Date: Mon, 7 Jun 93 22:01:40 MET DST
From: timbl@nxoc01.cern.ch (Tim Berners-Lee)
Message-Id: <9306072001.AA18673@ nxoc01.cern.ch >
To: uri@bunyip.com, weibel@oclc.org
Subject: Re: scalability of table lookup
Date: Mon, 7 Jun 93 13:42:26 EDT
From: weibel@oclc.org (Stu Weibel)
Subject: scalability of table lookup
Stu says:
In fact, libraries have solved this problem, at least the part of the
problem relevant to this discussion. The OCLC Online Union Catalog
contains roughly 28 million records (including who holds the items)
representing some 500 or 600 million items; this system supports Inter
Library Loan (ILL) for any member library. The aspects of ILL that
don't work so well have to do with physical delivery and lending
agreements which have little to do with our problem.
I don't believe this is really a scaling problem.
If I understand you correctly, you are saying that, given an
arbitrary unstructured key, that this system can find 1 out of
500 million items, in around 5 milliseconds? That is a useful
service.
The sort of figures we have been talking about asume
(say) that each person in the US generated on average 100
identifiers a day,that is 2.5e10 identifiers a day,
for 10 years .. that's 1e14 identifiers left around if noone
throws their mail away... in fact the rate may be less but other countries
may also be doing it... That sort of figure is really manageble
if you take the square root (one punctuation mark in the URN)
> What we don't necessarily have is a fast solution.

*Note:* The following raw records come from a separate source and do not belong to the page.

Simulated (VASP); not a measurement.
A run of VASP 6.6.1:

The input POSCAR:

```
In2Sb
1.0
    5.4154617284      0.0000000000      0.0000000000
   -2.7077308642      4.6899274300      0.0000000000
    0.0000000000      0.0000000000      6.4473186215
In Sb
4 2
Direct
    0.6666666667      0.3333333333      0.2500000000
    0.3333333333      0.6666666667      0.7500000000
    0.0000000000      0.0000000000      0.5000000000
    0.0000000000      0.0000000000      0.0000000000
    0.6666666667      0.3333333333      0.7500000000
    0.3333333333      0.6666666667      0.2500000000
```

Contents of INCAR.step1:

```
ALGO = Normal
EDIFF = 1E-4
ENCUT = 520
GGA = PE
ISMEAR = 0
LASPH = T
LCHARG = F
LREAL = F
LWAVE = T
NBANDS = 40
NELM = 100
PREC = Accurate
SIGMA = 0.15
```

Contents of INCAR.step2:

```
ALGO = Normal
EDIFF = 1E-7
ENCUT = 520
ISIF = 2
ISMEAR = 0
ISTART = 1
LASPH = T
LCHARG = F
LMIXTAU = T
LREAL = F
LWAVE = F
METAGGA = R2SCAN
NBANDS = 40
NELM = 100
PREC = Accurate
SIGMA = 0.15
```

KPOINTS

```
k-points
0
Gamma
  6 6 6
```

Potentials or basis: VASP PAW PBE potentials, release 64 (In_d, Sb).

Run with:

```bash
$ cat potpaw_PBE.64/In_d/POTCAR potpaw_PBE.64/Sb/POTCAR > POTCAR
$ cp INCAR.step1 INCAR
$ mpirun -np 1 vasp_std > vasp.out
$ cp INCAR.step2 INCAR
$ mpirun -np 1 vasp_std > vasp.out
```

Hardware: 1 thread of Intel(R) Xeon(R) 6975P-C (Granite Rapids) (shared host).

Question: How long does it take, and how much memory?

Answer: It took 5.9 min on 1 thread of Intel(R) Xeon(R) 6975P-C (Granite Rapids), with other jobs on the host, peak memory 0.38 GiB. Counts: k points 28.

How fast is fast? Is there a consensus here as to what constitutes
acceptable performance? 100 or 200 transactions a second is a very
reasonable target for servers of this kind (we routinely achieve 200
transactions per second on our cataloging system). The apparent speed
to the user/application would, of course, be dependent on load.
The zog experiments (I think) provided the figure of 100ms after which
a person's ability to solve problems with the system degrades. Not
much point getting it way below the ping time across the net.
Your figures definitely hold up the Peter Deutch method.
stu
Tim